From the beginning of intellectual existence, women have fought for a greater set of rights within their culture and community. In order to make a difference, one of them had to bravely step out of a socially determined mold. Women in Chicana and African American societies have done just that in order to assure their voices were heard among the masses. Through many means, including poetry, music, and political activism, women of Chicana and African American descent have certainly chosen the path least traveled by.
African American women specifically face a difficult history to battle in today's society. One area that African American women battle most is in the arena of sexual and psychological politics in opposition to both white America and their black male counterparts. In "Bad Sistas: Black Women Rappers and Sexual Politics in Rap Music," female rappers discuss the hardships they face opposing the commonly held belief that they are sexual objects, sexual predators, and subservient to black males. These "Bad Sistas" provide lyrical commentaries on the social and sexual power that women really have, deviating from those of black male rappers, a voice more readily heard.
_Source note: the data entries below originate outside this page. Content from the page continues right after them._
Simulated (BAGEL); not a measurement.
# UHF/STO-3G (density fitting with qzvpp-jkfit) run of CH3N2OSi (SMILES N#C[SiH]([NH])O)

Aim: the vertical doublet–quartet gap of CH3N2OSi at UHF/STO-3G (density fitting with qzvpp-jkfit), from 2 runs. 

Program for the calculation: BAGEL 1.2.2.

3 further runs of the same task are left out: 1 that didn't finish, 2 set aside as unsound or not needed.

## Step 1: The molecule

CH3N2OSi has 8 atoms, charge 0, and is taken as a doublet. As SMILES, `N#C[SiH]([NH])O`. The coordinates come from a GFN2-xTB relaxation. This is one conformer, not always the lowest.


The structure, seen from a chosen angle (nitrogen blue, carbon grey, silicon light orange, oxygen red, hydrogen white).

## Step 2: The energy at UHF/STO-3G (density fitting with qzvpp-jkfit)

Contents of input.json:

However, this opposition to the common voice of male rappers is not an easy one to undertake. Tricia Rose states, "First, and most obviously, it places female rappers in totalizing oppositional relationship to male rappers." (Bad Sistas 149). Second, the idea that black women rappers oppose the politics presented by black male artists and are feminist can be immediately interpreted to be anti-black or anti-male, which is not the sentiment held by most black female rappers (Bad Sistas 181). Therefore, these female rappers are trapped between a rock and a hard place; do they defend their feminine ideals, or do they forget their female cause and fight for a more "black power" cause like the black rappers?.